Teaching

At Middlebury, I teach courses in literary studies, with an emphasis on long eighteenth-century British literature. During my time at the University at Buffalo, I taught a wide variety of college writing and literature courses. On this page, you’ll find descriptions and syllabi for recent courses I’ve taught.

 

ENAM 225 – Eighteenth-Century Literature: British society, politics, and culture shifted dramatically over the course of the long eighteenth century (1660 – 1830) in response to the ascendance of an empowered mercantile bourgeoisie, the expansion of empire, and increasing British involvement and investment in the transatlantic slave trade. In this course, we will consider how writers and thinkers of this period grappled with these economic, social, and political transformations by reading novels, plays, poems, and essays.

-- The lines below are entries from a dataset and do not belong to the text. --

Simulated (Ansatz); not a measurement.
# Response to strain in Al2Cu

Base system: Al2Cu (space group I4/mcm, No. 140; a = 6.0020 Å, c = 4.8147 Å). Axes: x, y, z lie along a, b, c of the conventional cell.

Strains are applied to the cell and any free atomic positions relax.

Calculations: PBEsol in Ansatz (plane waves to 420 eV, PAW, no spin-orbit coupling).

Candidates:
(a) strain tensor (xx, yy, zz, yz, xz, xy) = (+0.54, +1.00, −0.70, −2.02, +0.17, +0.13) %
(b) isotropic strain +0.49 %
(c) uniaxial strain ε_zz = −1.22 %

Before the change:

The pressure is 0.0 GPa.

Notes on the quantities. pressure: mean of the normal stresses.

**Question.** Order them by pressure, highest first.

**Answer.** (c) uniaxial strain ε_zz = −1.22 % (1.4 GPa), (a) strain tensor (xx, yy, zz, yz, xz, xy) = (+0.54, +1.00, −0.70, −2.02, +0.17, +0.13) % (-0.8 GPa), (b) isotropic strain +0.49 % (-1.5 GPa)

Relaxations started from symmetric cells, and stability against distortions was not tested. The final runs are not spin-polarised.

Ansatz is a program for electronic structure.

While our exploration will be ranging and adventurous, we’ll return to a cluster of core questions over the course of the semester. When, how, and why does commerce—considered as a set of mercantile practices and as a concept or ethos—emerge as an organizing framework for understanding society or its politics? How does this frame align with or interrupt more longstanding ideas about virtue, civic belonging, and liberty? How does the new commerce prompt engagements with ideas about vice or violence? How do Britons square notions of English liberty with the burgeoning economic importance and cultural salience of racial slavery? What kinds of social perspectives are enabled by “mobility” of certain kinds of people and the displacement and dispossession of others? What literary forms, modes, and genres were especially suited to taking on these questions, and why? Finally, how can addressing these questions in the context of the eighteenth-century British Atlantic world help us think through related issues in our contemporary moment?

 

 

ENAM 103C – Reading Literature- Disaster: In this course we will learn how to understand literature by thinking about how literature helps us to understand the world(s) around us—even, perhaps especially, as those worlds begin to fall apart. As we familiarize ourselves with the fundamentals of literary analysis and interpretation, we will consider how representing disasters (whether real or imagined) enables writers to grapple with the complexities, contradictions, and violence of their societies, environments, histories, and futures. What do we gain, as readers and writers, from the exercise of imagining social, political, economic, or cultural collapse? How does literature enable us to grapple with the reverberations of crisis across varying time scales? What are the politics of representing violence? And how do writers negotiate these questions through aesthetic and narrative choices? These questions will frame our encounter with basic critical strategies for reading literature.